The parental leave account (PLA) is a savings account combined with a line of credit from the federal government. Essentially, families would be able to use the funds in these accounts to cover the cost of a one-year leave from work after the birth or adoption of a child. In addition, individuals could borrow against their leave accounts to cover other financial emergencies during the first two years of the lives of their children. If families did not have enough dollars in their accounts to cover the cost of the leave, the federal government would extend a low-interest loan to them, which they would have to pay back.
A parental leave account would be created when an individual of either sex obtained a Social Security number. An additional payroll tax of 3.5%, approximately one-quarter of the current Social Security payroll tax,15 would be deducted from the individual's earnings and credited to the individual's PLA with each paycheck. At the birth or adoption of a child, parents could borrow against their accounts for one parent to remain home for up to 12 months to care for the child. Individuals would be able to borrow up to 80% of the present value of their expected Social Security benefits. For example, an individual earning $25,000 today could borrow up to $70,000, across several leaves.16
Parental leave accounts (PLAs) would earn tax-deferred interest at a rate equal to the rate of inflation plus 2.5%. Individuals with funds in their PLAs would earn interest on their accounts, while debtors (those who have drawn down their accounts and borrowed from the government for their leaves) would be charged interest.

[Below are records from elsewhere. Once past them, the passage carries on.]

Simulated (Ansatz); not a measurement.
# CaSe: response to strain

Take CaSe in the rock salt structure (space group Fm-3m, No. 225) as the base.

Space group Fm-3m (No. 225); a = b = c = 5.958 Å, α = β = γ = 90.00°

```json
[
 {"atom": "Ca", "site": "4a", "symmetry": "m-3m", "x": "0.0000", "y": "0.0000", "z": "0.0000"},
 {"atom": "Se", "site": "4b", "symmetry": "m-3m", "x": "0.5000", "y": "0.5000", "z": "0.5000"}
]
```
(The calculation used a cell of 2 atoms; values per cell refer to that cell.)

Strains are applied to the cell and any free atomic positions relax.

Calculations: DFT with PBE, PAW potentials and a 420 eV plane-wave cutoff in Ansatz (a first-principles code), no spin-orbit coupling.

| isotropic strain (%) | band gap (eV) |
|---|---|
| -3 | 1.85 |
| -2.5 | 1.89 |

The PLA is the mirror image of a college savings plan. In a college savings plan, parents typically have at least 18 years to save for their child's education. With PLAs, the parental leave (and the expenditure) occurs first, and the funds are paid back as the child ages. It is anticipated that the PLAs of many parents would carry negative balances during parents' childbearing years; that is, parents would borrow against their accounts to finance their leaves. Upon retirement, the balance of the PLA would be transferred to a modified Social Security system (described below). Thus, individuals who, upon retirement, had positive cash balances in their PLAs would receive enhanced Social Security benefits, while individuals with negative balances in their accounts would receive reduced Social Security benefits, although all recipients would be guaranteed a minimum level of benefits.
A few examples will clarify how the program is intended to work. Table 4 illustrates the PLAs of families with different numbers of children, born at different times during the couple's relationships. The examples assume that real earnings are constant and that partners face the same earnings profile over their careers. The value of the PLA at retirement (age 65) is reported two ways—in terms of the annual household income and as a percentage of annual Social Security benefits.17 The first measure helps clarify the resources of the household needed to balance the PLA before retirement, while the second measure describes the potential effect of this account on retirement income.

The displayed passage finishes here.